A lucky injury? A strange thing to say – but I received a lower back injury that still affects me sometimes today. This is what happened.
In the late Summer of 1959, the noise told me that a friend had got into serious difficulties with the Bench Press exercise. He was only just able to keep the heavy bar from pressing down on his throat and he was weakening fast. I was the only one around. I ran to him and lifted the bar quickly to remove the danger. Thankfully he was OK. I, however, had seriously damaged my lower back. I had to have complete bed rest for quite a while. The bed was even supported by a board. So why was it lucky?
This was my Ordinary Level G.C.E. school year. The injury would remove many of my normal sporting distractions. Gone! When I returned to school, I was excused all physical activity for the Autumn Term. However, I was able to concentrate more on my school work! Looking back at my report book, my good progress compared to the previous year was there for me to see. This improvement gave me more “work confidence” and taught me a lesson. I had been spending too much time on non-academic matters and had not been paying proper attention to my current personal responsibilities. There must be a balance!
The injury had really affected me in terms of my view of sport. How? That School Year I did not play Rugby until late in Term 2, about 6 months after the injury. I played in the House Rugby Matches and for the School Second XV. I also turned out for the Cricket Second XI and the School Athletics Team but not in the Regional Meetings. I also took part in House Swimming and Basketball. Everything was toned down. I was very worried that the injury might happen again.
However! I really enjoyed the feeling of “pressure off”. I would estimate that the majority of boys I met at this “new level” felt the same as me. Weight and running training did not seem to be as necessary – if at all. It was very noticeable how quickly my general muscle tone and strength became, to some degree, diminished.
Later, when I was playing rugby as an adult, many players in the clubs’ “lower ranked” teams simply turned up on Saturdays. Win or lose they enjoyed the game, the pint and the chat. They went home, got on with their lives and came back the next Saturday. They were happy with their level of involvement in sport.

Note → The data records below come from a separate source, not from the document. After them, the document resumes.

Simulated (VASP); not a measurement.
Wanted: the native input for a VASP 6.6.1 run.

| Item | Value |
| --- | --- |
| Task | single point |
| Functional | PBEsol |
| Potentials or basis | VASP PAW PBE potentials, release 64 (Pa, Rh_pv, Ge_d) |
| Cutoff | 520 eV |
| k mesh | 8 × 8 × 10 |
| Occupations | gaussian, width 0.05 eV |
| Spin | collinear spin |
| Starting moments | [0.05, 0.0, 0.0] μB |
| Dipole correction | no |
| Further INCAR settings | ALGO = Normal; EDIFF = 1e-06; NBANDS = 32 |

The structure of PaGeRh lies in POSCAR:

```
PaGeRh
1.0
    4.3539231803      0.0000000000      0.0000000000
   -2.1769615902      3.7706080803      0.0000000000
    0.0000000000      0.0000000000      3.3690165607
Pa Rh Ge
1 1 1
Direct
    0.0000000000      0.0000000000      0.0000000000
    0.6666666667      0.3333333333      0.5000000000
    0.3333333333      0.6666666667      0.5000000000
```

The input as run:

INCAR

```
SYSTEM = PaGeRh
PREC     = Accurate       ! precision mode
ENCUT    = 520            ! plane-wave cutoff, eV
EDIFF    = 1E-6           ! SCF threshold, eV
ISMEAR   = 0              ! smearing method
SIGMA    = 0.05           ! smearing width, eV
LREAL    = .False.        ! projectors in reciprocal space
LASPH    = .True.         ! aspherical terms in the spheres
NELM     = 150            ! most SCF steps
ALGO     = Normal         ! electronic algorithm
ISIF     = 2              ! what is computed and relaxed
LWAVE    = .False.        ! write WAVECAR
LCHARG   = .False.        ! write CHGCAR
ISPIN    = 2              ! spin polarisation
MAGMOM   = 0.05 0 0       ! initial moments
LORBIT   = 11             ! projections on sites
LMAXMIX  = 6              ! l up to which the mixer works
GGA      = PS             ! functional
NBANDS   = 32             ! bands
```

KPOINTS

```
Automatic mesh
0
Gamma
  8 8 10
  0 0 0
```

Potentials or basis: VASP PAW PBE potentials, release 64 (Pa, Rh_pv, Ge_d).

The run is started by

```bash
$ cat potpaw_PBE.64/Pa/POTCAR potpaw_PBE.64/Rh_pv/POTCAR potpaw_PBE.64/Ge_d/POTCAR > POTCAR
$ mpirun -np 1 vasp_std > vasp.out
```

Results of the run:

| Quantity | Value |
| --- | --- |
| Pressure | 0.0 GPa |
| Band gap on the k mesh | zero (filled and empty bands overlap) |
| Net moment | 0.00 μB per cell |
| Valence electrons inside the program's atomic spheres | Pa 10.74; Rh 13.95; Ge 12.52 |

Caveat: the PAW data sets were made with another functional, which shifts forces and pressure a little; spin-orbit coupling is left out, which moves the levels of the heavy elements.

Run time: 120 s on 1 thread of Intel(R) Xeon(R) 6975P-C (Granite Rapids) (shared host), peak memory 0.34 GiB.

Take part in sport but do so at a level at which you are really at ease? Not everyone will agree with this. I refer to Golf. To do well, there is often a lot of luck needed. It’s nice to get pars or birdies and to win money or trophies but sometimes those things just happen anyway on the day. If that were not the case, why can’t golfers do it every time? It is not necessary to always compete and perhaps spoil the day. Enjoy the walk, the talk and the friendship. Perhaps even vary the number of holes you play in tune with how you feel and, as the old saying has it, “smell the flowers along the way“.